Transport Coefficient J(t)

The transport coefficient \(J(t)\) is the central quantity connecting microscopic particle dynamics to measurable scattering correlations. It appears as the time derivative of the position variance and encodes the full history of velocity correlations.

Definition

Following PNAS 2024 SI Eq. S-38, the transport coefficient is defined as the time derivative of the position variance:

\[J(t) \;=\; \frac{d}{dt}\,\mathrm{Var}\!\left[x(t)\right] \;=\; 2\,\mathrm{Cov}\!\left[x(t),\, v(t)\right]\]

where \(x(t)\) is particle displacement and \(v(t)\) is the instantaneous velocity. The factor of 2 arises from the chain rule applied to the variance of a Gaussian process.

Green-Kubo Formula

The transport coefficient admits a Green-Kubo [GreenKubo] integral representation (PNAS 2024 SI Eq. S-38):

\[J(t) \;=\; 2 \int_0^t \mathrm{Cov}\!\left[v(t),\, v(t')\right] dt'\]

This connects \(J(t)\) to the velocity autocorrelation function. When the velocity process is stationary, the integrand depends only on \(|t - t'|\), recovering the classical Green-Kubo relation for the diffusion coefficient.

Physical Meaning

The transport coefficient has a direct physical interpretation:

  • Position variance growth: \(\mathrm{Var}\!\left[x(t)\right] = \int_0^t J(t')\, dt'\)

  • Instantaneous diffusivity: \(J(t)/2\) gives the time-dependent diffusion coefficient

  • Long-time limit: for an equilibrium Wiener process, \(J(t) \to 2D\) as \(t \to \infty\)

The distinction between \(J(t)\) and the standard diffusion coefficient \(D\) is crucial for nonequilibrium systems where the transport properties evolve in time.

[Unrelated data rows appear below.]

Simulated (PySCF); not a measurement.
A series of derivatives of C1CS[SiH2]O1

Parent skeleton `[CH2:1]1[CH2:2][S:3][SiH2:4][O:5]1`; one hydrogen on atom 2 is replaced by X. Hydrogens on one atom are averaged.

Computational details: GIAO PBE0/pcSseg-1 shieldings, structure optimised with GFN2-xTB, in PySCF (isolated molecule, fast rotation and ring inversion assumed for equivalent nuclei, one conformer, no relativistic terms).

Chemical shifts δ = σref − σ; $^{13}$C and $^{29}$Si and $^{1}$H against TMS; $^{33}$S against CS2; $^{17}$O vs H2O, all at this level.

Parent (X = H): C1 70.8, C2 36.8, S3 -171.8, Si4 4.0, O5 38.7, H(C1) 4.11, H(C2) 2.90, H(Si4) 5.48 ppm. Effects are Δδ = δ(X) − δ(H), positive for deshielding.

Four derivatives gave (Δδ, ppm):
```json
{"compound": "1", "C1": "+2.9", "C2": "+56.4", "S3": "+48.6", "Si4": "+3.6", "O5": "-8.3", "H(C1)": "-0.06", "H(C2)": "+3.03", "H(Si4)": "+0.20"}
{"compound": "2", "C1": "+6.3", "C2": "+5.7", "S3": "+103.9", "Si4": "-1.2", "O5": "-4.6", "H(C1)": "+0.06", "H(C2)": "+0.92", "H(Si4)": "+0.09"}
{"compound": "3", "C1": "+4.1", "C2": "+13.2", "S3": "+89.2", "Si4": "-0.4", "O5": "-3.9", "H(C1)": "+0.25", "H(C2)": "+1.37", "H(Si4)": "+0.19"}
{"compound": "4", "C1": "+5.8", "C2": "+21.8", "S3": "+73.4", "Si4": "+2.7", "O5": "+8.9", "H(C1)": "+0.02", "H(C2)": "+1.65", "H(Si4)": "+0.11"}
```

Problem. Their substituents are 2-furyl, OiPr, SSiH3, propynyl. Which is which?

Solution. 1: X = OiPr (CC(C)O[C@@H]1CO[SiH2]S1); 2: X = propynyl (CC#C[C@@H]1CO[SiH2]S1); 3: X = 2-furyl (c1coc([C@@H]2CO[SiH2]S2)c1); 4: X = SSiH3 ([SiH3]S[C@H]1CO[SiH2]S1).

Power-Law Parameterization

For practical fitting, the transport coefficient is parameterized as a power law with offset (PNAS 2024 SI Eq. S-105):

\[J(t) \;=\; D_0 \, t^\alpha + D_\mathrm{offset}\]

where:

  • \(D_0\) is the transport prefactor in \(\text{\AA}^2/\text{s}^\alpha\)

  • \(\alpha\) is the transport exponent (dimensionless)

  • \(D_\mathrm{offset}\) is a constant rate offset in \(\text{\AA}^2/\text{s}\)

The exponent \(\alpha\) classifies the transport regime:

Exponent

Regime

Physical example

\(\alpha = 0\)

Diffusive (Wiener)

Free Brownian motion, \(J = D_0 + D_\mathrm{offset}\)

\(\alpha < 0\)

Subdiffusive

Confined motion, viscoelastic media

\(\alpha > 0\)

Superdiffusive

Active transport, persistent motion

\(\alpha = 1\)

Ballistic

Constant acceleration

Connection to Diffusion

Classical diffusion models are special cases of the \(J(t)\) formalism:

Wiener process (standard Brownian motion):

\[J(t) \;=\; 2D \qquad \Longrightarrow \qquad \mathrm{Var}\!\left[x(t)\right] = \int_0^t J(t')\, dt'\]

For constant \(J\), the variance grows linearly, but the implementation always computes this integral numerically.

Ornstein-Uhlenbeck process (diffusion with restoring force):

\[J(t) \;=\; 2D\left(1 - e^{-\gamma t}\right)^2\]

where \(\gamma\) is the relaxation rate. At equilibrium (\(t \gg 1/\gamma\)), \(J(t) \to 2D\), recovering Fickian diffusion.

Connection to Macroscopic Rheology

The transport coefficient bridges microscopic scattering measurements to macroscopic material properties. From PNAS 2024 SI Eq. S-134:

\[J(t) \;\approx\; \frac{k_B T}{\pi r} \left|\dot{\gamma}(t)\right|\]

where \(k_B T\) is the thermal energy, \(r\) is the particle radius, and \(\dot{\gamma}(t)\) is the local shear rate. This generalized Stokes-Einstein relation connects the measured \(J(t)\) to the time-dependent rheological response of the material under flow.